Does that mean we’ll see the legal industry shift en masse to a virtual model? The answer is not black and white.
First, some semantics. It’s important to understand the difference between a virtual firm and one that just provides some services, like a client portal, over the internet. A true virtual firm, as the term has come to be used, has no fixed brick-and-mortar space. All services are provided by attorneys and staff working remotely. It relies entirely on cloud-based software to accomplish law firm administration functions, from client intake and conflicts checks, to billing and collections.
Contrast this with firms that still have a physical office presence, and use software or outsourcing to handle some, but not all, of their processes. That’s not a virtual firm.
A 2019 article from The ABA Journal has a good rundown of the benefits of running a virtual firm. Five partners from virtual firms all had glowing things to say about the model they’ve chosen. It’s probably no surprise that they mention the savings on rent and other overhead. Using cloud-based processes, they say, also makes them more efficient.
Many virtual firms take a different approach to the financial side of their business as well. Lawyers at some virtual firms act as contractors and can work as much or as little as they want. They pay a percentage of what they collect in billings to the firm. While that may not be a model that suits everyone (particularly those used to the more stable compensation structure of the traditional law firm), it’s very attractive for parents, caregivers and those wanting a more balanced life.
Yet there are still plenty of upsides for law firms with an office. Yes, there is overhead—however, don’t underestimate the value of a physical space where attorneys and staff gather. While email, phone and videoconferencing do provide connections, we are social beings that rely on face-to-face interactions to feel secure and valued.
There’s also something to be said for the image of having an office. It conveys stability and permanence to clients that place a high value on such things. They know where you are and that you’re not going anywhere.
Think, too, about all the informal mentoring that occurs simply because partners pass associates in the halls or nod into their offices. So much institutional knowledge is transferred that way, almost unintentionally. That has benefits for strengthening firm morale, fostering connection and creating better lawyers to serve clients. Firms distinguish themselves based on their service, so that’s no small thing. Having a physical space also makes people feel less isolated and more part of a team—and everyone pulls in the same direction with the same goals.
There are definitely pros and cons to both ways of operating a law firm. On the surface, virtual may seem better, particularly from a financial point of view. But firms that ignore the intangible benefits of having people work together in the same space may do so at their peril.
But does it actually have to be a choice between one or the other, with no middle ground? Not really—there are plenty of ways to reap the benefits of both setups.

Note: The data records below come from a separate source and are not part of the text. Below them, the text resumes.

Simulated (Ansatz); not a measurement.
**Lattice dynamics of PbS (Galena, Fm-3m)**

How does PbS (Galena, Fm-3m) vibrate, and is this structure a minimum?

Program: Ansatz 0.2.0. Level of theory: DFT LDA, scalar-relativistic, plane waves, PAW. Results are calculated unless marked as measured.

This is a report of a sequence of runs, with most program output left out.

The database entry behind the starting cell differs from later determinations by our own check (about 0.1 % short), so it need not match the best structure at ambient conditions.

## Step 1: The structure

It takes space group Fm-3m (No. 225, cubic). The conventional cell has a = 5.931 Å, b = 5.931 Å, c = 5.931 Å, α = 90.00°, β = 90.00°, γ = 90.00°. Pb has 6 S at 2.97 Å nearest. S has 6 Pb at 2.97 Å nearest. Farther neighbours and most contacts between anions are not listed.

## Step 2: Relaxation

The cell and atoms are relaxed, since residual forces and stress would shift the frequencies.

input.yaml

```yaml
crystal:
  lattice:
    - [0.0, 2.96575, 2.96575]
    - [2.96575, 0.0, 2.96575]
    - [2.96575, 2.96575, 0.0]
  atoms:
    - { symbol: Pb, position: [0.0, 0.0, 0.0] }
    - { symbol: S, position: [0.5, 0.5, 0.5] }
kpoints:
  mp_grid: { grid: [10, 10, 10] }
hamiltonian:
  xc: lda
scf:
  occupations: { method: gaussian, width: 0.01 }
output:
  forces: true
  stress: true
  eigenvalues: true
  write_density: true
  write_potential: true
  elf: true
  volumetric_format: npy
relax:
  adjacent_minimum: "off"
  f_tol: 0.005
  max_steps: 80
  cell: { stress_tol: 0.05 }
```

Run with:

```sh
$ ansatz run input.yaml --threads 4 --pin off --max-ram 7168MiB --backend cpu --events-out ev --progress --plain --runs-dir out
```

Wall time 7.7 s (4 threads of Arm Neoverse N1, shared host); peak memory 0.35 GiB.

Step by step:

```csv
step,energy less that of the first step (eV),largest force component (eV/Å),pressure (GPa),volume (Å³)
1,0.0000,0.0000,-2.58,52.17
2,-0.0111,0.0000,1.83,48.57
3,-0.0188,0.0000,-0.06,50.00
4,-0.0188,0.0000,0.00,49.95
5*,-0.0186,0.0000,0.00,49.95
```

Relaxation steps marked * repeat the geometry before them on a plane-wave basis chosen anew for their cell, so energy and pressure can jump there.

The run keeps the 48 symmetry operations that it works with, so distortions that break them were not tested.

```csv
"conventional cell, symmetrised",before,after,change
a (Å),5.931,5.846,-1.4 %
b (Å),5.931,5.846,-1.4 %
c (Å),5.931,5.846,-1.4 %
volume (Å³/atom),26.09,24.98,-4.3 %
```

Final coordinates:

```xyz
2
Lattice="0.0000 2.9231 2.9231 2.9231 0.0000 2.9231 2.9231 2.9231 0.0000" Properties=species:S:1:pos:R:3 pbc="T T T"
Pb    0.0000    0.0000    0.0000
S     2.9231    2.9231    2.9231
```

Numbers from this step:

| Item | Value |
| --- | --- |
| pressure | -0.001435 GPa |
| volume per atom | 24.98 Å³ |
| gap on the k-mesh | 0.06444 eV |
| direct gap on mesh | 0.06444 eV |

For example, a firm may maintain a physical office for its attorneys and select employees, while relying on a virtual back-office team to handle day-to-day stuff like operational needs, conflict checks, billing and invoicing.
Others have adopted the “hoteling” concept in which they maintain a small number of offices for a large number of attorneys. Nobody has an assigned office. Lawyers and staff reserve them in advance for when they want to be there. Often times, firms that have moved to this structure looked at how much of their office space was vacant every day and decided they could reduce the square footage and still provide a place for people to go to work.